Earlier this year one artist's chocolate sculpture of Jesus Christ wasn't leaving a good taste with many, 41% of you calling it "sacrilege." However, 34% of you wanted one for Easter! Maybe Halloween will do, because it looks like it's been resurrected!
"My Sweet Lord," an anatomically correct milk chocolate sculpture of Jesus Christ that infuriated Catholics before its April unveiling was canceled, returns Oct. 27 to a Chelsea art gallery, its creator said Tuesday. This time, artist Cosimo Cavallaro said he expects the public exhibit to proceed without a problem.Cavallaro seems to be optimistic, but last time he had to cancel he was receiving death threats! It seems most are willing to turn a blind eye this time around since it's not on a religious day.

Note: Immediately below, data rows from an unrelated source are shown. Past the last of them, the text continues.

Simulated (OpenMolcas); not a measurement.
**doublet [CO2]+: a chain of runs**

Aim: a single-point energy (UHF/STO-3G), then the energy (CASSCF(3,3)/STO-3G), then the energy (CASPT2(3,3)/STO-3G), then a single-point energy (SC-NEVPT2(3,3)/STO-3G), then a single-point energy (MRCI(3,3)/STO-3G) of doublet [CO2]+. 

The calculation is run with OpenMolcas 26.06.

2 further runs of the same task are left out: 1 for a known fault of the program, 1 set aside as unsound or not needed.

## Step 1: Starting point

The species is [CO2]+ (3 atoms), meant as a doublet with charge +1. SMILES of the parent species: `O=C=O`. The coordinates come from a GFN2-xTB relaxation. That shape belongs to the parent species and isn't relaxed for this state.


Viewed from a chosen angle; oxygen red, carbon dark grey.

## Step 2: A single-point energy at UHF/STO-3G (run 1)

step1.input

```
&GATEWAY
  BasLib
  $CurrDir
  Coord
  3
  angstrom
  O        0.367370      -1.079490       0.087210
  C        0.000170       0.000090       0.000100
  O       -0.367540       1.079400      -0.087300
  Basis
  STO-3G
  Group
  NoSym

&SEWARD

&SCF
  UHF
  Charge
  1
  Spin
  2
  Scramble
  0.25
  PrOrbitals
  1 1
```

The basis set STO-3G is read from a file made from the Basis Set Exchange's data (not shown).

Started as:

"We don't approve of the piece at all, but it's not something we're going to protest," said Kiera McCaffrey, the league's director of communications. "This is much less an in-your-face assault on Christians, and it's not happening during Holy Week."The original piece was stored in Brooklyn and eventually eaten by mice, so this new 200 lbs of chocolate is fresh! And if you want to see this high calorie Christ the exhibit will be at the Proposition Gallery in Manhattan, accompanied by a set of chocolate Catholic icons including the Virgin Mary. Trick or treat!
Photo via WWFF.





Oh, man! Was it really necessary to sculpt Jesus' chocolate ding-dong?
The Mouses-a! They eatta uppa my Jeesus!
Oh crap - sorry, he's Canadian.
Wait, this is the spirit of Christianity that they're so proud of? Death threats for something you don't agree with because it's an "in your face assault on Christians"? Whatever happened to turning the other cheek? Would Jesus approve of protests or violence for any reason other than somebody actively taking up arms against you? I hate religion. It's so hypocritical.
Some christian loves this kinda stuff. It makes them feel relevant and gives them a way to "profess their faith".
HALLELUJAH!!! THE CHOCOLATE PROPHET SON OF GOD RETURNETH!!!
You guys are so cool and above it all.
Screw you establishment!
Hey, you got chocolate in my savior!
You got savior into my chocolate!
Mmmmm....rich in holy goodness!
The mice ate it?
Death threats for something you don't agree with because it's an "in your face assault on Christians"?
I predict exactly zero of these threats will be carried out.
Although, I dare the artist to make a chocolate Mohammed. I predict he doesn't have the chocolate sculpted balls to do so.
I find this piece extemely relevant thinking about the hungry apostles at the last supper. Didn't Jesus say eat me or something like that. If he did, this is probably how the apostles saw him. Or for that matter how he saw himself. Quite possiblly an important piece. The mice ate him too. That's relevant too ... A religious metaphor of some kind that eludes me until I discover if it is milk or dark ... Ghiridelli or Hershey ... Very thought provoking.
It could be anybody. It could be the artist's dad who probably abandoned him. It has no resemblance to any classical depiction.
Yeah I too would love for this artist to make a chocolate Mohammed. We'll get to see (1) how brave the artist really is and (2) what the followers of a "religion of peace" will do.
yeah, fuck this guy right in the ass.
or is that offending him?
it's so easy to knock Christianity these days. It's also boring. A total chocolate bore.
What the fuck is wrong with new york transplants? What an intellectual cluster fuck of worthless shit.
oh wait...sorry I forgot this is a hipster Jen Carlson I hate my father post.
Yes, Jen Carlson, just get it all out. There's a good girl.
Jesus was black.
They should donate it to a soup kitchen after the exhibition so it can do some good.
I can't wait for someone to make a chocolate Mohammed statue. That will be sweet.
somehow i got mad about this but now i realize that i don't care.
fuck all religion.
My Sweet Lord!? LOL
Pretty ironic that someone sculpts a Jesus out of chocolate and it looks like George Washington on a cross. Couldn't it at least had black features, and looked like Michael Jordan or Chris Rock or whatever?
Matty if you hate ny so much stay out of gothamist. no, really, go away.
the chocolate jesus isn't offensive, there is no urine, no elephant dung, no porn pictures. chocolate isn't offensive. he's just naked. that's all. if you find nudity offensive then go protest all the artwork at the met. it is not a big deal.
We do get to eat it after the exhibition don't we? I mean this just takes Transubstantiation to the next level. At least you see the part you're eating.
Sweet Jesus!
they should put all of the christians who are outraged by chocolate jesus in a stadium with muslims who are outraged by Mohammad cartoons and see who can be more outraged. Afterwards, gas them all!